Since you mentioned those specific examples, I see a commonality and so I'm going to assume you're primarily concerned about organizing files that are not authored/generated by you. (Except possibly pictures/photos since you might be talking about jpgs from your personal iPhone or digital camera.)

This distinction is key because software like Org-Mode, Evernote, MS OneNote, etc is better for personally generated note taking -- like classroom lecture notes, or brainstorming, or personal todo lists. Those tools are not suitable for saving and managing a terabyte of movie files. However, they have one exception to the "being bad at managing collections of the world's data that I didn't write" -- they do have very good "web clipping" functionality. Instead of saving url bookmarks that might suffer digital rot, you can use the web clip tool. (Personally, I prefer to save important webpages as .mhtml archives. This doesn't work for javascript heavy sites but for the type of informative webpages I want to save for later reference, this usually isn't an issue.)

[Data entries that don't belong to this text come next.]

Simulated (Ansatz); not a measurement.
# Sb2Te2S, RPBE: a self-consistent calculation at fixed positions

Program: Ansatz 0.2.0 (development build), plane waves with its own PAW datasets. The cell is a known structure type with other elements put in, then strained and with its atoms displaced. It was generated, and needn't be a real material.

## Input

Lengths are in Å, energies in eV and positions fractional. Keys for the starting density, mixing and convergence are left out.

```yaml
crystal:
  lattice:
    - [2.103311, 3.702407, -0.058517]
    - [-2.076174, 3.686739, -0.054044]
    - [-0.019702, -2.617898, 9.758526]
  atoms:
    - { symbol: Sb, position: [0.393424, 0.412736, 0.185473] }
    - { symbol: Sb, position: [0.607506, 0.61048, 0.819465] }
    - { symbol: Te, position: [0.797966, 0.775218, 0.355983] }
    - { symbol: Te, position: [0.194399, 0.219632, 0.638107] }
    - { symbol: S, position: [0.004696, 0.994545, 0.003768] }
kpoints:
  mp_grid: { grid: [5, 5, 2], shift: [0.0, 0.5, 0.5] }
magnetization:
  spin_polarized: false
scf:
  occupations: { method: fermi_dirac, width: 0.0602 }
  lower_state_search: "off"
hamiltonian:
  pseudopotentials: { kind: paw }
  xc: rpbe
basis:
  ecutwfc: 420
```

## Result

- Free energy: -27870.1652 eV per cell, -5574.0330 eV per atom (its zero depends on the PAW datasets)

Likewise, the software that's good at cataloging a "library" of collected files with capabilities for custom tagging (e.g. Adobe Lightroom for photos, iTunes for music, Zotero for pdfs, etc) are the wrong tools for archiving personal notes.

For a disparate collection of digital files, the best method I've found is to leverage the native filesystem in Linux/Mac/Windows. Create a hierarchy of well-named folders to build a sensible taxonomy and put all your pdf, epub, mp4, jpg, mp3 in meaningful locations. There is no good universal organizing software for organizing all the file formats that has the longevity and transparency of the native file system.

4 comments

> However, they have one exception to the "being bad at managing collections of the world's data that I didn't write" -- they do have very good "web clipping" functionality. Instead of saving url bookmarks that might suffer digital rot, you can use the web clip tool.

Let me warn you: I tried to use OneNote this way. The web clipper is really nice and I used it heavily to clip everything interesting on the web from my desktop and my phone until my OneNote file reached 8GB. Syncing just completely gave up and there is no way to export everything in a usable format.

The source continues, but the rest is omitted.